Contrary to what Kenyan friends had promised, it takes me just 30 minutes to clear with immigration at the Murtala Mohammed airport.

I had been told I’d spend hours clearing and that I’d definitely pay a bribe. I had small denominations of dollars, but nobody asked for a bribe. The pink suitcase, which I had forgotten to wrap while in Nairobi is intact. Lagos is, so far, my success story.

As I cart away my luggage, I get a text from dad: “Gen Murtala Mohammed was a revolutionary military Head of State in Nigeria. He was assassinated in a bloody coup.”

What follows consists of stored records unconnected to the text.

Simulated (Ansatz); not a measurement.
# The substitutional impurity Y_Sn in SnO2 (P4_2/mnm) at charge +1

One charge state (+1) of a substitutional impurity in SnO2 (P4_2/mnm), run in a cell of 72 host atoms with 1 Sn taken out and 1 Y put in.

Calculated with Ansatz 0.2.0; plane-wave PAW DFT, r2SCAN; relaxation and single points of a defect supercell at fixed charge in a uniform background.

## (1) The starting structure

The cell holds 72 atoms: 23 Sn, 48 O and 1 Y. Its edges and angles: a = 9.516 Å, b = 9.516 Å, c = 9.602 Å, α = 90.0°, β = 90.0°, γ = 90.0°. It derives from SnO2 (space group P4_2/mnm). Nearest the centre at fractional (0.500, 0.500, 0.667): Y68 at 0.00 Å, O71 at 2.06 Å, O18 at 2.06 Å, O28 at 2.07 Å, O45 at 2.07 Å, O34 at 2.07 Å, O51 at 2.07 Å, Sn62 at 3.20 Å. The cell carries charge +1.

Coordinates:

Dad’s is the first history lesson I’ll get on the bloody political history of Nigeria. Later, when I visit the National Museum in Onikan, I’ll marvel at the number of coups, though the guide will firmly forbid me from taking a photograph of the bullet-riddled Mercedes Benz Gen Mohammed was killed in.

Lagos is a lot like Dar-es-Salaam; a city clad in hot, humid coastal air. Yet its rather indifferent sign, ‘This is Lagos,’ makes me realise that this is not an easy-going Swahili coastal town, and I should not let my guard down yet.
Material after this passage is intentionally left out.